Two investors can look at the same company—and come away with completely different conclusions about its sustainability performance.
Take Volkswagen. One rating system might classify it as a laggard, another as average, and a third as a leader. At first glance, that looks like inconsistency—or even a flaw in ESG ratings.
But the issue is not the company. It’s the lens.
ESG ratings are often treated as a single, comparable metric. In reality, they are better understood as different analytical models, each designed to answer a different question. That is why MSCI, Sustainalytics, and CDP can score the same company very differently—without any of them being wrong.

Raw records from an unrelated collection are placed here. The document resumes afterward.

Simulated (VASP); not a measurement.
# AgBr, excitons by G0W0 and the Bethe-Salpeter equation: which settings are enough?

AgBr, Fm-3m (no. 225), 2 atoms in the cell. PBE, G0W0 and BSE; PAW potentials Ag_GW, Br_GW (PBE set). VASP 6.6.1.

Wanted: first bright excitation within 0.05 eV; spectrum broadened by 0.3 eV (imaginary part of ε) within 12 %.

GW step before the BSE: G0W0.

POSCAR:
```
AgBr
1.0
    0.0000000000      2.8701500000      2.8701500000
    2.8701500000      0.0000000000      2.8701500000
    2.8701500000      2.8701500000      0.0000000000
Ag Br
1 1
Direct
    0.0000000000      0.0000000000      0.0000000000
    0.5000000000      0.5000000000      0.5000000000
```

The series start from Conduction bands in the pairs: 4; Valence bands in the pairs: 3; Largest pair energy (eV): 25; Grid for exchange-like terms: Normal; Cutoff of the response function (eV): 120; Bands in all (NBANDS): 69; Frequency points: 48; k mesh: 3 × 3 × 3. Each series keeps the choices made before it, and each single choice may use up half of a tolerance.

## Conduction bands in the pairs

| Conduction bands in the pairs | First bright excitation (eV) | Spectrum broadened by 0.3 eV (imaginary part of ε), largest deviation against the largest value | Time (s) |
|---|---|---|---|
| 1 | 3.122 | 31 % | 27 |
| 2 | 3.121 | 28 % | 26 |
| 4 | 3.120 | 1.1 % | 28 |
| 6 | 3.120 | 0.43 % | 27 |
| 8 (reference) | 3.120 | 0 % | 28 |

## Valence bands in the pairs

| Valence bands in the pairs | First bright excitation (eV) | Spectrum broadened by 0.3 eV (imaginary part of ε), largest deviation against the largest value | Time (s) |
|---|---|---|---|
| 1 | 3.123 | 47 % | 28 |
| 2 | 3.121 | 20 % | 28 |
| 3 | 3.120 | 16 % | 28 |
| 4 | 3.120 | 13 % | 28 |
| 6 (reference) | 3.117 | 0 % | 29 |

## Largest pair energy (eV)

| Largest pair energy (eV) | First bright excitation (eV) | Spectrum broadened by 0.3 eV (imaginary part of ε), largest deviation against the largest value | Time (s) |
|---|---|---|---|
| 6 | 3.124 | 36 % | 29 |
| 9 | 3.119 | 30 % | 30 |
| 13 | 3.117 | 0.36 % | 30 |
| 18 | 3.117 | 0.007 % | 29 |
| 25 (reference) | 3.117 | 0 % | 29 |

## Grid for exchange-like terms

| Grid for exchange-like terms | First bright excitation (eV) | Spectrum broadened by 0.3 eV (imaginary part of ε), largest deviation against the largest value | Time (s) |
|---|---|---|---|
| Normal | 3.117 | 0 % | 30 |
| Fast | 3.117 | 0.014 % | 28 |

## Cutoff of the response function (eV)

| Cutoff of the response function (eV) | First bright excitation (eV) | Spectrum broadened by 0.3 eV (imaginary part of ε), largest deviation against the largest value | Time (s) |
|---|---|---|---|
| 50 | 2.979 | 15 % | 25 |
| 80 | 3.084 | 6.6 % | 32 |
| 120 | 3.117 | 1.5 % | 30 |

The easiest way to understand ESG ratings is to stop asking which one is correct and instead ask: what is each rating trying to measure?
These are not variations of the same score. They are fundamentally different perspectives.
Once you look under the hood, ESG ratings are built through a series of choices: objective, scope, data used, measurement approach, and aggregation logic.
Small differences at each stage compound into large differences at the end. Research shows that the biggest drivers are scope and measurement—not weighting, as is often assumed.
In many cases, companies with strong climate disclosure score well on CDP, but not necessarily on broader ESG ratings.
Volkswagen is a good example: strong climate disclosure can support a higher CDP score, while broader ESG risks and legacy governance issues can weigh on other ratings.
The same pattern appears in sectors like aviation and chemicals, where transparency may improve even while structural emissions exposure remains high.
With CSRD coming into force, there is a growing expectation that standardized reporting will make ESG ratings more comparable. It will help—but only to a point.
Standardised disclosures improve data quality and consistency. But they do not change what rating providers prioritise or how they interpret the same data.
The real risk is not disagreement between ESG ratings. The real risk is treating them as directly comparable, objective, and decision-ready.
That creates false precision. In practice, it can lead to portfolio bias, misinterpretation of sustainability performance, and over-reliance on a single score.
ESG ratings do not disagree because one is flawed. They disagree because they are designed to measure different aspects of sustainability.
The question is no longer “Which rating is correct?” but “What does this rating actually tell me—and is that what I need to know?”